My mother Feliksa, was living near Bukaczowce with her mother Katarzyna Wolnik until 1943 (part of her family was deported earlier by Soviets to Siberia).  In the summer of 1942 (or 1941) my mother, at that time 16 years old, was ordered by the Germans to travel to Germany to work. (If she refused, she would be arrested.) So one day, after saying good bye to her mother, she was walking with a suitcase to the station at Bukaczowce, to enter a special train to Germany.

At the main square of Bukaczowce, a Jewish male (20 years old) she knew a  little bit (his name was perhaps Schloma, his parents had a "restaurant" at Bukaczowce) noticed her, and asked where was she going. Then he persuaded her not to obey German orders, and to hide near her mother. After this conversation my mother took one day long lonely walk through forest (and crossed Dnieper River), and went to some distant relatives.

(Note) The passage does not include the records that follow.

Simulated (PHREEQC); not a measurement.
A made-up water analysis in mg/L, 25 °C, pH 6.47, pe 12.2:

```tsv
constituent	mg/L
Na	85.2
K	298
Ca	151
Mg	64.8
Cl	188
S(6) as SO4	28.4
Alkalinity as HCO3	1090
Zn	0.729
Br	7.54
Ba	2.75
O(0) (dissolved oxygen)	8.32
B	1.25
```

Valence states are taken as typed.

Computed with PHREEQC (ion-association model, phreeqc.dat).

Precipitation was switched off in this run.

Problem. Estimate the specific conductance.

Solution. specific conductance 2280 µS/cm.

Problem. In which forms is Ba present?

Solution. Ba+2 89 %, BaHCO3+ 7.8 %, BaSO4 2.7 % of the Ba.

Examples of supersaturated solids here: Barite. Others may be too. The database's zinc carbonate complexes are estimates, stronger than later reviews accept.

She was hiding for several months, until the relatives bribed a local police commander. She and my grandmother were then living at the outskirts of Bukaczowce. That time Schloma and some other Jews  were hiding in local forests. (Some of them had guns, so perhaps they formed a partisan unit.) Sometimes they would visit at night the house of my grandmother and my mother, who were preparing  bread and some food for them.  In 1943 situation got so dangerous, that my mother and my grandmother decided to escape to Lwow, and later to Krakow. They never returned to Bukaczowce, and my mother does not know whether Shloma and those other Jews survived.